This was a week that featured an epic level of badness and stupidity in America, but those on the leftward half of the political arena – accepting for the moment that the venerable terms “left” and “right” have not been rendered hilarious by historical circumstance – found a silver lining. On closer inspection, however, I’m beginning to suspect it’s a tinfoil hat. We have been told once again, for the 443rd time, that sooner or later all the leathery, old, white Republicans will wither away and Democrats will inherit the earth. Sounds good in theory, but I have two questions: What Democrats? And what earth?
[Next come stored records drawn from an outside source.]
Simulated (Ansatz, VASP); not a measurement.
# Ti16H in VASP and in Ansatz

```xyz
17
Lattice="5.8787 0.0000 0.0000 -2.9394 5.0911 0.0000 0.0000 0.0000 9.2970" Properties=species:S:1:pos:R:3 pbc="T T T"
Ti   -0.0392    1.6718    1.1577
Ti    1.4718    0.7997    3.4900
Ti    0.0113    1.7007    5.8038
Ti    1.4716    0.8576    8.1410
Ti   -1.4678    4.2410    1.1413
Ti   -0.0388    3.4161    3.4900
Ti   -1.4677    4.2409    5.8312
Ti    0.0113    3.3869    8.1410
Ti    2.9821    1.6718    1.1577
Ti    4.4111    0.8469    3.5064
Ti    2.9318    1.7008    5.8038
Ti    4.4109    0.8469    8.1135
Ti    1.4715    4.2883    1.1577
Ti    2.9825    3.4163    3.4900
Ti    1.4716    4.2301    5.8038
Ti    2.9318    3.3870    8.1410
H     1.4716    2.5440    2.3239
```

There was another insane GOP candidates’ debate, on a night when I was called away to watch the new “Star Wars” movie – which, whatever its flaws, had fewer problems with continuity and clarity. This debate was purportedly about foreign policy, which in Republican-land is a nebulous realm synonymous with one of those horror movies where the killer is inside the house. In all seriousness, when did right-wingers get so damn scared about everything? It would be funny if it weren’t also gruesome and grotesque: Republicans are supposed to be the testosterone party of rugged American individualism, as seen in Chevy Silverado commercials, and what I saw on that stage was not John Wayne facing down two dozen Comanche warriors but a bunch of lardass dudes with boiled-lobster complexions and quivering jowls, terrified of the invisible Muslim mice under the bed.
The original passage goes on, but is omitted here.